TODAY | August 03, 2013
>>> as millennials are doing it. samantha from working mom's lifestyle is here to help. good morning.
>> good morning.
>> let me read the numbers. argt pugh research center 36% of young adults 18 to 31 were living at home last year, the highest number in 40 years.
>> it is.
>> is that a good thing?
>> it's never a good thing. we don't raise our kids in the hope that they will return to the nest. that's never our dream as a parent. we want to raise children that are self-sufficient and self-reliant and able to get a job on their own and thrive. these statistics respect showing that.
>> a lot of young people will tell you the job market isn't what it used to be and salaries aren't what they used to be. moving out isn't always an option.
>> absolutely. for a lot of kids in college, grad school , this doesn't reflect college numbers. it's not because more kids are attending college or grad school . we are seeing such a deep increase, a dramatic increase that it's about much more than that. i think it's a combination of economics and also parenting styles .
>> parenting styles in that this is a generation of the helicopter parent .
>> it's the first generation we are seeing that was the product of this hovering kind of parenting. we all know now that the helicopter parent leads to a less self-reliant child.
>> that leads to my next question. in some cases is this delaying adulthood -- not having the responsibility of paying rent, paying utilities and all the things that come with living on your own?
>> sure. when you are living at hole you are not able to have a normal adult relationship. when you go out on a date, you go home to your parents' house. every part of your life is stunted when you live at home unless you have an exit strategy . for parents whose kids have a clear exit plan , i'm living at home for two years to save money, that's a different thing.

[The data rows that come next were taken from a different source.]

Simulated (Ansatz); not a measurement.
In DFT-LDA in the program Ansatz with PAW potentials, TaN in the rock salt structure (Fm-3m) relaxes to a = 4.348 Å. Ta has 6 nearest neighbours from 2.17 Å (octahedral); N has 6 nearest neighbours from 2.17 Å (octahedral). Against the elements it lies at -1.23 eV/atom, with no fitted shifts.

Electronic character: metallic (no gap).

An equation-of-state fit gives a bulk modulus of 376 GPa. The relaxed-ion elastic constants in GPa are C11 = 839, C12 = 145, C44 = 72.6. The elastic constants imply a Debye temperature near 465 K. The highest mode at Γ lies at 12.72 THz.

>> the relationship is obviously different. this is an adult. you don't necessarily want to kick them the out the door. how do mom and dad and the the kids navigate this?
>> it's about how ambitious your child is. if your child has no desire or motivation to leave, you have to be tougher. make some rules and set ground rules and have them contribute financially. however if your child is ambitious and trying to save money for a couple of years and has a specific exit strategy , there is no need to worry.